While on the School Farm, a group of kids gather wood and learn how to split the wood with a wedge and maul and also some hacksaws while they put smaller pieces of wood onto makeshift sawhorses. Safety equipment is provided, as is the watchful eyes of school staff. Another group of kids get to go in the sugar shack, which isn’t very big and this is where they learn how the sap turns into maple syrup. Once they are in the sugar shack, Mr. Nixon tells them rules of what is very hot and what not to touch. They have 100 gallons on the school’s truck full of sap that then gets pulled up into the top of the sugar shack through a hose and big container above the boiling syrup bins. Under the syrup bins is the stove, where students get a chance to throw in firewood very carefully to help the syrup boil. A hydrometer is used to measure the sugar percent, not the temperature of the syrup. When it gets to 37%, it is ready. It then gets stored in gallons. The kids are excited to have a small sample from last year’s syrup that was still very good! They produce about 20-25 gallons of maple syrup each year, which is dependent on the weather.
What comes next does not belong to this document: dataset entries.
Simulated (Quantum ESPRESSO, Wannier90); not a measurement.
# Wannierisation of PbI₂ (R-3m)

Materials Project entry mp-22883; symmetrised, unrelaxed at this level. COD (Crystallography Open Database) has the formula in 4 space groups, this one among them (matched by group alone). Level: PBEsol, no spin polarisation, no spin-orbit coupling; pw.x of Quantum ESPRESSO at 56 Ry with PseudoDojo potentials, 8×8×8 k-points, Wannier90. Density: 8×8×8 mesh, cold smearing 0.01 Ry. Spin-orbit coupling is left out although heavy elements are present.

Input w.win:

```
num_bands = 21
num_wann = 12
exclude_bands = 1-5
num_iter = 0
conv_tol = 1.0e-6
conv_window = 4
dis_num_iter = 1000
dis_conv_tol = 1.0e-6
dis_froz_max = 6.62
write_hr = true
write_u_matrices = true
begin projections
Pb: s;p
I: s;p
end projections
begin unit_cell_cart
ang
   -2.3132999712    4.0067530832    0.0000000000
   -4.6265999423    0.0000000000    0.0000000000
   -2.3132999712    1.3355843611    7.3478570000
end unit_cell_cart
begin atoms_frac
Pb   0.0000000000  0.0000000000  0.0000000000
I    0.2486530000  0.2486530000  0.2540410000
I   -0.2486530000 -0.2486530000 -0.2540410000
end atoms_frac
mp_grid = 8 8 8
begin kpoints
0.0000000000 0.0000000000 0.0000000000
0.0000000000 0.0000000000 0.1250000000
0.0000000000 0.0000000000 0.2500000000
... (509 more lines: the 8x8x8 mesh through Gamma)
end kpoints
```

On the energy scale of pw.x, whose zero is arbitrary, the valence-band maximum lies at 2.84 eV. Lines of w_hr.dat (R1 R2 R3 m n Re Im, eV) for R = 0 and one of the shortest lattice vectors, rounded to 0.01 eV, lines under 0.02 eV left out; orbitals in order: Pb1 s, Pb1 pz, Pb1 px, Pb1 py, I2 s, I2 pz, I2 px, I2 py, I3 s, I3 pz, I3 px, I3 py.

Mr. Nixon also shows the students three kinds of syrup: (1) a regular bottle of Log Cabin Syrup that has High Fructose Corn Syrup, (2) a clear bottle of Corn Syrup, and (3) the all natural maple syrup. He will then ask the kids questions about each one. When they learn that the all natural maple syrup is in a smaller bottle than the store brand and the price is more than the regular bottle of pancake syrup, they are amazed because it takes longer to produce and does not have any chemicals/additives in it.
Since Mr. Nixon has been retired for the last 3-4 years, I asked him, what stands out to him when the kids are here on the farm or when they are tapping the trees? Mark says, “It amazes them (kids) with the sap coming out of the tree and they say, “Wow!” When they taste the syrup that comes out of the tree with pancakes, kids using the tools and power drills for those who have special needs, and the knowledge they have of power drills (because they have one at home), and that hands on is the most important way for them to learn!”
The school farm normally has a “Farm Day” in the spring, however, it is cancelled for this year. They give syrup to pay debts to Life Action Camp at Fuller’s.
Not only does tree tapping happen at Fuller’s, but as you take a drive through the neighborhoods in Buchanan, you will find buckets at the bases of seven trees in the 300 block of Detroit Street.

The Vergnon family, Chris, Mara and their 11 year-old daughter, Emma carry-on the tradition that they learned when Chris and Mara attended Buchanan schools. They have been doing it for the past 7-8 years in front of his parents home. For every 40 gallons of sap that they collect, they make 1 gallon of maple syrup. They are also tapping their black walnut trees at their house outside of town and those produce 50 to 1 compared to the sugar maples on Detroit Street. When tapping trees every year, Chris says “You have to tap in a different spot. The tree will heal itself and the hole will close.” A spile or a tap, and they are hammered in with a hose attached to it, and then goes into the lid of the food-grade white buckets that sit on the ground. Emma uses her muscles quite well as Mom and Dad do too, while carrying the buckets of sap to the big container in the back of their pickup truck to take home and boil.

So, what do they do with the syrup? Emma, their daughter, says “Tasting it and putting the hot maple syrup over vanilla ice cream.” “We also give it as gifts to our family and friends,” says Mom, Mara.
Just another way of keeping traditions alive from school to family.